Trust Me: I Can Make It All Better

politicalprof:

As we leave the “silly season” of the presidential campaign, we’re about to enter the “leadership” phase. From now until the election, but especially during the soon-upcoming conventions, you’re going to hear endless claims about one candidate or another’s extraordinary ability to “lead” … and, of course, about the other candidate’s profound leadership “failures.”

Here’s the thing, though: what campaigns and supporters mean by “leadership” is almost always utter nonsense.
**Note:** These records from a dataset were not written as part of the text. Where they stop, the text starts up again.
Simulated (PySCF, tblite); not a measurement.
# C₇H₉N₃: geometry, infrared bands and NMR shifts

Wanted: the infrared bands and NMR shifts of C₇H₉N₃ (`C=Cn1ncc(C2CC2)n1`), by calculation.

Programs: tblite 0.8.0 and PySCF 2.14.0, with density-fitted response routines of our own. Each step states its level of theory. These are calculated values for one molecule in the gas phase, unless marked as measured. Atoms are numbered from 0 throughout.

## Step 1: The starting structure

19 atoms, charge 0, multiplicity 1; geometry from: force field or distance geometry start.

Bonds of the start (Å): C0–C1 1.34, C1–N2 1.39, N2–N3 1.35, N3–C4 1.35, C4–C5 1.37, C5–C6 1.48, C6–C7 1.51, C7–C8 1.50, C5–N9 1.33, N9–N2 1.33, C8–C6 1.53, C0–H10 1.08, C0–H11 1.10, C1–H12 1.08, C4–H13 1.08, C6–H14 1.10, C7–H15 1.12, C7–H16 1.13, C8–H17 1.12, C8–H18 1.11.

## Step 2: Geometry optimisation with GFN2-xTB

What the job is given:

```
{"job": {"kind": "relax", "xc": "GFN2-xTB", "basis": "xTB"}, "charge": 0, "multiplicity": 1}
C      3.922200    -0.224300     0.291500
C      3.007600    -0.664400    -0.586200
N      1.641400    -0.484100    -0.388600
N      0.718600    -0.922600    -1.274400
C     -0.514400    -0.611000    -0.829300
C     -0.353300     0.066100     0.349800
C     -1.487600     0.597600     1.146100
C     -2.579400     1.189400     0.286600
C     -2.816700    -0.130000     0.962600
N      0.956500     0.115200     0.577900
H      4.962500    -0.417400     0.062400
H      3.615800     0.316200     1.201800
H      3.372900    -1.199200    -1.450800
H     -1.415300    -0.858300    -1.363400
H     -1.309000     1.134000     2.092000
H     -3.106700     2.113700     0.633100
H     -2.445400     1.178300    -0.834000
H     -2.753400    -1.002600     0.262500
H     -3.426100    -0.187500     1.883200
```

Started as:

What campaigns and candidates mean by “leadership” is “heroic leadership.” What they mean is that their candidate, like some movie president, has such remarkable skills that if elected the candidate will make an inspirational speech, engage in some politically heroic action, or otherwise pull off some grand political maneuver that transforms the political system from corruption or chaos and makes society whole again … all while protecting our economy, our natural splendor and our human rights. You can almost hear the movie music rising in the background, can’t you?: vote for me, the promise goes, and I can lead us to the promised land.

People like me look at these promises and either giggle (if we’re feeling in a cheery mood) or despair (since people seem to believe them and then get disappointed when it turns out the promises don’t come true). Why? It’s not hard to explain: heroic leadership bears absolutely no relationship to what presidents actually do or what powers they actually have.

Seriously. Presidents find significant checks and balances on their power. Congress, a body over which presidents usually have very little influence at the best of times, has to sign off on most presidential proposals. The Supreme Court can flout a president’s will. States and local governments can challenge the federal government. Bureaucrats can shape policy to their preferences, not the president’s.

Think of it this way: imagine a president goes to a hostile Congress and gives the single best speech ever given to promote the president’s goal. I’m talking “I Have A Dream” meets “The Gettysburg Address” with a little “St. Crispian’s Day” thrown in for good measure. When that extraordinary speech concludes, what powers does the president have to make Congress do what the president wants that the president didn’t have before the speech? That’s right: not one.

Rather than being heroes, successful presidents tend to be good at the give and take of daily politics. They know how to navigate Congress and appeal to the broader public at the same time. They have great patience and yet are able to move quickly when the time is right. They are, as one of Franklin Roosevelt’s biographers put it, foxes, not lions.

So as you watch the forthcoming “leadership” follies, remember that you are being lied to. No president can be heroic quite like the ones in the movies, and Congress and the rest of the political system almost never reacts to presidential heroism quite the way they do in the movies. Heroic leadership is a great film plot. It’s just not a great way to be a president.

Then again, you should also keep in mind that you are being lied to because you demand that you be lied to. You will be promised a movie president because you insist on movie presidents. You want to believe that one candidate is such a great moral, intellectual and political leader that he —usually he, but that’s another post — can overcome every challenge. And since you want to believe it, campaigns sell it to you … even though they know it’s not true.

But don’t be surprised when real presidents don’t live up to your expectations. Unlike the movies, presidents stay in office after the credits roll.